Add low-level API calls for bpf_link_get_next_id() and
bpf_link_get_fd_by_id().

Signed-off-by: Andrii Nakryiko <andriin@fb.com>
---
 tools/lib/bpf/bpf.c      | 19 +++++++++++++++++--
 tools/lib/bpf/bpf.h      |  4 +++-
 tools/lib/bpf/libbpf.map |  6 ++++++
 3 files changed, 26 insertions(+), 3 deletions(-)

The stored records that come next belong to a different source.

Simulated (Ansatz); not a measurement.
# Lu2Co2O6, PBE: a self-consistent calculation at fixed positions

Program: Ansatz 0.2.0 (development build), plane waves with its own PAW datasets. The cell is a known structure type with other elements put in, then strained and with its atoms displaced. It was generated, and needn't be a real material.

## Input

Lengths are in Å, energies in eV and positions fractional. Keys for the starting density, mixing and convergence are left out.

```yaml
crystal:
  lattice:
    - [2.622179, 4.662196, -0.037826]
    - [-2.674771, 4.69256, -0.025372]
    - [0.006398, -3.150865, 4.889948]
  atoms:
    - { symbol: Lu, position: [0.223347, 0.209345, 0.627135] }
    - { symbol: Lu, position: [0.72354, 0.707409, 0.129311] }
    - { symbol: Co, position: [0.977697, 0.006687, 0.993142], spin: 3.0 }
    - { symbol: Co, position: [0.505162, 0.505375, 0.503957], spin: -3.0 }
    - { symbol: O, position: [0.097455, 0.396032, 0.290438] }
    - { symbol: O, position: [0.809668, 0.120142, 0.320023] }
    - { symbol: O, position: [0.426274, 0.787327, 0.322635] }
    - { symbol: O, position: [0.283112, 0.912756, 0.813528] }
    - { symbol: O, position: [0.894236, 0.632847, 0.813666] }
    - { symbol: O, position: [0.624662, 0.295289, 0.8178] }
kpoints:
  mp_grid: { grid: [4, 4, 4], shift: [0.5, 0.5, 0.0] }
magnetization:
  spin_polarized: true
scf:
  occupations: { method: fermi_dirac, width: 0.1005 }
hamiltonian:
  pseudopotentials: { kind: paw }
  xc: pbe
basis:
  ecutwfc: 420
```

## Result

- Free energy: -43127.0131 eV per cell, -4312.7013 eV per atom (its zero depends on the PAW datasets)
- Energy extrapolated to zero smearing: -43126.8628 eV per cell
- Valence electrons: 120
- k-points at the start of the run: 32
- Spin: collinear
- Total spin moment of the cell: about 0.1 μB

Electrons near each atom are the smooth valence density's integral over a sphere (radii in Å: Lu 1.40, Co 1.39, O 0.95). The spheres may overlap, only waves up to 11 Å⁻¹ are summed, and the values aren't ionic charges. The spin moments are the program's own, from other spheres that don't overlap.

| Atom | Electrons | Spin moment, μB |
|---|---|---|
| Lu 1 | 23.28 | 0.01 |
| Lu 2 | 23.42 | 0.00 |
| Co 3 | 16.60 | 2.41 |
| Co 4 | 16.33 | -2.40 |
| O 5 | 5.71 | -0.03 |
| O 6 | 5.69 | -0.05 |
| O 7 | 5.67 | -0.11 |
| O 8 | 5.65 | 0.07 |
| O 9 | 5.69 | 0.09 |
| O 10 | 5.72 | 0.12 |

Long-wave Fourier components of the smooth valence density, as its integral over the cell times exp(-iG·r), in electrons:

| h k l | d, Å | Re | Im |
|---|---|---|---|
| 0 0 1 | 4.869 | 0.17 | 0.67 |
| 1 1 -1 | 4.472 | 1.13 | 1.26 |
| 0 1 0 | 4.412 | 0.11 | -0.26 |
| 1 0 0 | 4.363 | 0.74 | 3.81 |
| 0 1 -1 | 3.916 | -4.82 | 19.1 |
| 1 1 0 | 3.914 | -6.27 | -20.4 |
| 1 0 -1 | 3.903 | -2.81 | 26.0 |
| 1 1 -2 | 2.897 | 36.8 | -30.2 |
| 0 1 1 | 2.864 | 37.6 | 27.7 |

diff --git a/tools/lib/bpf/bpf.c b/tools/lib/bpf/bpf.c
index 5cc1b0785d18..8f2f0958d446 100644
--- a/tools/lib/bpf/bpf.c
+++ b/tools/lib/bpf/bpf.c
@@ -721,6 +721,11 @@ int bpf_btf_get_next_id(__u32 start_id, __u32 *next_id)
 	return bpf_obj_get_next_id(start_id, next_id, BPF_BTF_GET_NEXT_ID);
 }
 
+int bpf_link_get_next_id(__u32 start_id, __u32 *next_id)
+{
+	return bpf_obj_get_next_id(start_id, next_id, BPF_LINK_GET_NEXT_ID);
+}
+
 int bpf_prog_get_fd_by_id(__u32 id)
 {
 	union bpf_attr attr;
@@ -751,13 +756,23 @@ int bpf_btf_get_fd_by_id(__u32 id)
 	return sys_bpf(BPF_BTF_GET_FD_BY_ID, &attr, sizeof(attr));
 }
 
-int bpf_obj_get_info_by_fd(int prog_fd, void *info, __u32 *info_len)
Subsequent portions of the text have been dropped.